Discrete Mathematics | Propositional Logic | Test 1 | Question: 5

Question

A compound sentence is a $\textit{tautology}$ if it is true independently of the truth values of its component atomic sentences. A sentence is $\textit{atomic}$ if it contains no sentential connectives.              

A sentence $P$ is said to $\textit{tautologically imply}$ a sentence $Q$ if and only if the conditional $P \rightarrow Q$ is a tautology.    
      
When two sentences tautologically imply each other, they are said to be $\textit{tautologically equivalent.}$ P and Q are tautologically equivalent when and only when the biconditional $P \leftrightarrow Q$ is a tautology.       
       
If $P$ and $Q$ are distinct atomic sentences, the sentence $P$ tautologically equivalent to which of the following? (More than one option may be correct)     
        

• A. $\neg P \rightarrow P$      
         
• B. $P \rightarrow \neg P$      
         
• C. $P \vee Q$     
        
• D. $P \vee \neg P$

Answer 1

The question is asking :- Which all the options are (tautologically) equivalent to P?

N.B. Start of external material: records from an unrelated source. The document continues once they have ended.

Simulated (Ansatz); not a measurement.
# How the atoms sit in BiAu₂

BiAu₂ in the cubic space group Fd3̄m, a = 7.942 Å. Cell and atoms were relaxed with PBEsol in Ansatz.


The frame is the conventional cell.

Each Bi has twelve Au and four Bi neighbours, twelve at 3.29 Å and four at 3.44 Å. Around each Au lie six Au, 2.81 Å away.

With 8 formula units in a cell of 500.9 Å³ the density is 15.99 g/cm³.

• A. $P’ → P = (P’)’ + P = P$ and $P \leftrightarrow P$ is a tautology
• B. $P → P’ = P’ + P’ = P’$ and $P \leftrightarrow \neg P$ is not a tautology
• C. $P + Q$ and $P \leftrightarrow (P \vee Q)$ is not a tautology
• D. $P + P’ = True$ and $P \leftrightarrow True$ is not a tautology  

So, P is (tautologically) equivalent to option A only.